24 Aug STOP trying to engage your team!
‘Employee engagement’ is a big ‘buzz word’ at the moment but many people misunderstand what it actually is or how it is attained.
Let’s get one thing straight, employee engagement isn’t a ‘thing’. It doesn’t exist in the real world; it is a concept, an idea that someone created.
One definition, and there are many, is ‘Employee engagement is the extent to which employees feel passionate about their jobs, are committed to the organisation, and put discretionary effort into their work’.
One problem is that business leaders talk as if employee engagement is a thing to ‘get’ – “We need more employee engagement”. The way to do this (so we are told) is to raise our employee engagement score.

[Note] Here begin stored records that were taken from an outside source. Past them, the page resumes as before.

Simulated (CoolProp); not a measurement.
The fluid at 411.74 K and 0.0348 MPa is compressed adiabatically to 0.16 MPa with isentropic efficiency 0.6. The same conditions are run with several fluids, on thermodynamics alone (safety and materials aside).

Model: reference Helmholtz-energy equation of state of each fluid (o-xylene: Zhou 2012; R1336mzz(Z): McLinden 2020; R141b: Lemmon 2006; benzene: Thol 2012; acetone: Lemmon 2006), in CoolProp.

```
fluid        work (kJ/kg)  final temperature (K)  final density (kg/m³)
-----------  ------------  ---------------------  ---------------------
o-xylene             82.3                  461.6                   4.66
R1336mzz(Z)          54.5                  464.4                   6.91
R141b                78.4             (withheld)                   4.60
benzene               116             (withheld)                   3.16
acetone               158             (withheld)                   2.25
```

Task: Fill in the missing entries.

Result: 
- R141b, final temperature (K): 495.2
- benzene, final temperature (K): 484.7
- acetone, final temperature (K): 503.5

The real issue is leaders are chasing employee engagement like some people chase happiness. Happiness (like employee engagement, is the result of) other actions, patterns and thoughts. Just like you can’t make yourself be happy, neither can leaders make employees be engaged.
It would be like going up to one of your team and saying “Ok, now, be engaged! I want you to really work on raising your sense of engagement with the practice”. Daft, but you see leaders doing just this sort of thing!
Employee engagement is a result that occurs from having healthy practices in place, including your team in decisions that affect them, communicating clearly, knowing how their actions help the practice reach its goals and from team members feeling valued for what they contribute.
Employee engagement isn’t the goal. It is an indicator of a practice’s health that brings about other good things (increased productivity, removal of non-value add, opportunity to add value, improve the client journey and reduce staff turnover). Just like having blood pressure in the healthy zone (110/70) isn’t the ultimate goal – being healthy and living a long life is the goal, which in turn is more likely to happen when your blood pressure is good!
So the practical application is to focus on developing healthy habits and patterns of work in your practice and the good results will follow (using ‘employment engagement’ as a gauge of health).